Boeing’s Albaugh, top staff to move to office space in Seattle tower

It seems that Renton is going to have to share the title of world headquarters for Boeing's Commercial Airplanes Division with the rest of Puget Sound.

It seems that Renton is going to have to share the title of world headquarters for Boeing’s Commercial Airplanes Division with the rest of Puget Sound.

At least that’s not Chicago, where Boeing’s corporate executives planted their flag in 2001 on the city’s Near West Side, leaving Seattle and environs feeling jilted. They were looking for a more central location for their global company.

Now, sometime this spring, Jim Albaugh, the division’s president and CEO, will plant his flag in downtown Seattle, taking with him about 80 employees now at the headquarters building at Boeing’s Longacres complex in Renton.

He’s also looking for more space and a more central location between Everett and Renton. About 2,000 Boeing employees will remain at Longacres, part of the company’s total Renton payroll of about 13,000.

A Boeing spokesman said it would be incorrect to say that the headquarters for the commercial division is now in Seattle. The headquarters won’t reside in any one building, he says. “It’s best to consider the headquarters as Puget Sound,” said the spokesman, Tom Brabant.

Still, that is a change. The commercial division was headquartered in north Renton for decades before it moved to the Longacres complex in the late 1990s.

Albaugh and corporate and business staff of the commercial division will occupy two floors (about 45,000 square feet) in the Russell Investment Centers on Second Avenue in downtown Seattle. It’s 42 stories; Boeing’s corporate headquarters is in a 36-story Chicago skyscraper.
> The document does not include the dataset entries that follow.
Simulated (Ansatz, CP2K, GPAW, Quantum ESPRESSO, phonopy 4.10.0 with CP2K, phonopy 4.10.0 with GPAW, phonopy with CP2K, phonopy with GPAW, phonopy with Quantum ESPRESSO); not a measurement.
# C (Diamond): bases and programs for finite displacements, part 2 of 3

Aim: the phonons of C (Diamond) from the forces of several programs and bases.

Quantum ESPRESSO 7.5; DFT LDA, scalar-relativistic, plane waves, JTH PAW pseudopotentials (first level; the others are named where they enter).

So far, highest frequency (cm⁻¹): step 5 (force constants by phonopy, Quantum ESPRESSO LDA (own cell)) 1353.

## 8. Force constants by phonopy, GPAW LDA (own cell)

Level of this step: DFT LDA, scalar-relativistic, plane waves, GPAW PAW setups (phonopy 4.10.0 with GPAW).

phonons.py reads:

Albaugh will maintain an office in Renton, where the ever-popular, single-aisle 737 is built, and in Everett, where Boeing’s two-aisle airplanes are built – the 767, 777, and now the 787 Dreamliner.

“He’ll spend a lot of time at both locations,” Brabant said.

Of course, Boeing has been in Renton a lot longer than in Everett, where the company in 1968 started building the 747, the world’s largest jetliner. That was roughly the same year Boeing started production of the 737 in Renton.

Boeing built its first airplane in Renton in 1941, an experimental flying boat used for reconnaissance. The jet age was launched in Renton, where Boeing produced its first-ever jet, the 707, in 1954.

In the 1970s the Renton Chronicle called Renton the “jet capital of the world” across the top of its front page.

Boeing has about 925,000 square feet of space at the two Longacres buildings on Oakesdale Avenue Southwest, but the company has outgrown the office space as its employee numbers have increased, Brabant said.

The 80 or so employees moving to Seattle from Renton will include such front-office departments as sales and customer support, communications and marketing, business development, human resources and the legal and financial departments.

And it makes sense to have executives in downtown Seattle, where airplane customers typically stay, Brabant said.

Mayor Denis Law said Boeing hasn’t asked for any additional space, other than at the 737 production plant.

A Seattle business blogger put the decision to move to Seattle this way when it was initially announced last year:

“Part of the reason for the addition is that the Boeing (NYSE: BA) Renton-Tukwila commercial airplanes headquarters building, while modern, is in the middle of a relative wasteland in terms of restaurant and hotel amenities for airline executives and highly placed government officials who make aircraft purchase decisions.”

Law offered an alternative view.

“While I wouldn’t define the headquarters area as a wasteland, it clearly doesn’t have hotels or restaurants in the immediate vicinity,” he said. “The ‘wasteland’ certainly is good enough for the regional headquarters of the Federal Reserve Bank and a new facility for Bank of America.”